Most of the time, I shoot RAW because I want to control what the result looks like. But sometimes, the in-camera settings actually result in something that is very much to my taste. And sometimes, some images are challenging and getting something I like from the RAW file can be difficult. And sometimes, both happen at the same time, and I'd be pretty happy to just use the JPEG (maybe make some minimal tweaks), and move on.
Also, occasionally, it could be nice to use the (embeded) JPEG as the source in the color mapping, and the RAW as the target, but you can only do that if you have access to the JPEG.
Describe the solution you'd like
I'd like to optionally be able to swap out the normal RAW pipleline with an extract-JPEG-from-RAW stage, followed by the normal JPEG pipeline.
I'm thinking it would be a combination of three things:
- a processing module, to be used at the very first stage of the processing pipeline, which would take a RAW file as input, and provide the embeded JPEG as output. Maybe it can have a parameter to select which JPEG we want if there are several, but likely going with the highest resolution one is enough.
- a new "module order", alongside with "v5.0 for RAW input" and "v5.0 for JPEG/non-RAW input", called something like "v5.0 for JPEG extracted from RAW input". This is because the module suggested in step one would need to be at the start of the pipleline instead of the stack of non-optional modules actually needed for normal raw development. This new module order would be identical to the one for JPEG, except that it would have the "JPEG extract" module as the first thing. This would be manualy selectable from the module order dropdown for any raw file that has at least one embeded JPEG.
- a new button in the duplicate manager, similar to "duplicate" and "original", called "extract JPEG" or something similar, available on raw files with at least one embeded JPEG.
Alternatives
Maybe I'm wrong that this would need a alternative module order. Maybe it can simply be a module, turned off my default, that sits at the very start of the RAW pipeline, and if turned on, it would turn off/bypass the other raw modules (pretty much: everything up to and including demosaic). Whichever makes the most sense architecturally.
A simple alternative is to use the camera's RAW+JPEG mode, and have it save both as separate files. However:
- When there's a full resolution (or high enough resolution) JPEG in the RAW file, that's wasteful of disk/card space
- If that's just for occasional use, it's easy to forget to set that mode
- I'd rather manage the resulting rendering as a duplicate, rather than as a grouped image. That's not very different, but the small difference isn't too helpful. These are two views of the same photo. Treating them as two different files, even grouped, isn't terrible, but it's not helpful either.

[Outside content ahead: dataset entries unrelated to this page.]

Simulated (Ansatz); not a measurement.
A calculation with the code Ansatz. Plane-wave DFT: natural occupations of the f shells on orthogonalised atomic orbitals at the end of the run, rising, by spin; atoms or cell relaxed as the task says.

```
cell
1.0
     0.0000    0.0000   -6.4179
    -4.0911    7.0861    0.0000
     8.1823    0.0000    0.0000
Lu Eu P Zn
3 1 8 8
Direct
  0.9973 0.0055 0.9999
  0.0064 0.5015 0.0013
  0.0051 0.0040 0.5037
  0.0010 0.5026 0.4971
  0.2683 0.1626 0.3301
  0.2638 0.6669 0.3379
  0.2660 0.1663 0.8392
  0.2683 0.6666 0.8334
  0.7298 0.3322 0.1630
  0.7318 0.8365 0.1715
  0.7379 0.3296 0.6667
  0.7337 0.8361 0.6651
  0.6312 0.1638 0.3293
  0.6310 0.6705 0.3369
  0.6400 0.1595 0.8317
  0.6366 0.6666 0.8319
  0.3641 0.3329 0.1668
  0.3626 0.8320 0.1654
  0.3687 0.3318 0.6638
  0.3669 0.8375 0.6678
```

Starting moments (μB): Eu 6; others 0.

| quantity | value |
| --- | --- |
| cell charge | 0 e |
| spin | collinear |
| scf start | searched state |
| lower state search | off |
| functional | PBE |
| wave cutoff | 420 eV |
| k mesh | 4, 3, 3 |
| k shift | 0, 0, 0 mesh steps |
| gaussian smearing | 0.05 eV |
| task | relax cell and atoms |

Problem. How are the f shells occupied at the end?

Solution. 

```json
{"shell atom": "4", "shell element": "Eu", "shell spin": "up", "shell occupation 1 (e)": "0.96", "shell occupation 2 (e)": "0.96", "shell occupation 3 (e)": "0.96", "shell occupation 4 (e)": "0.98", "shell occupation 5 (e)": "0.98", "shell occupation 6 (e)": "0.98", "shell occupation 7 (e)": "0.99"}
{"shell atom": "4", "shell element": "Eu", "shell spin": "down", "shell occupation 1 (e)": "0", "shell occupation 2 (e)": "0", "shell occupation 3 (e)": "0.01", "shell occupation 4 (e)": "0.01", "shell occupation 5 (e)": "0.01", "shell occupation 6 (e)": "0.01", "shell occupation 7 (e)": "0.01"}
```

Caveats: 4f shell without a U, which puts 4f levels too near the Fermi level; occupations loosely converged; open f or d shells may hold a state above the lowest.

Also, I can do manually what I am suggesting that darktable would do here, invoke exiftool -b -JpgFromRaw input_file.CR2 > output_image.jpg manually, and import both files. However, the workflow would be simpler if that could be done without relying on external tools. Also, though this is a minor point, just like the RAW+JPEG camera setting, this results in two (grouped) files, not one file with one or more duplicate, and that's not ideal.
Is your feature request related to a problem? Please describe.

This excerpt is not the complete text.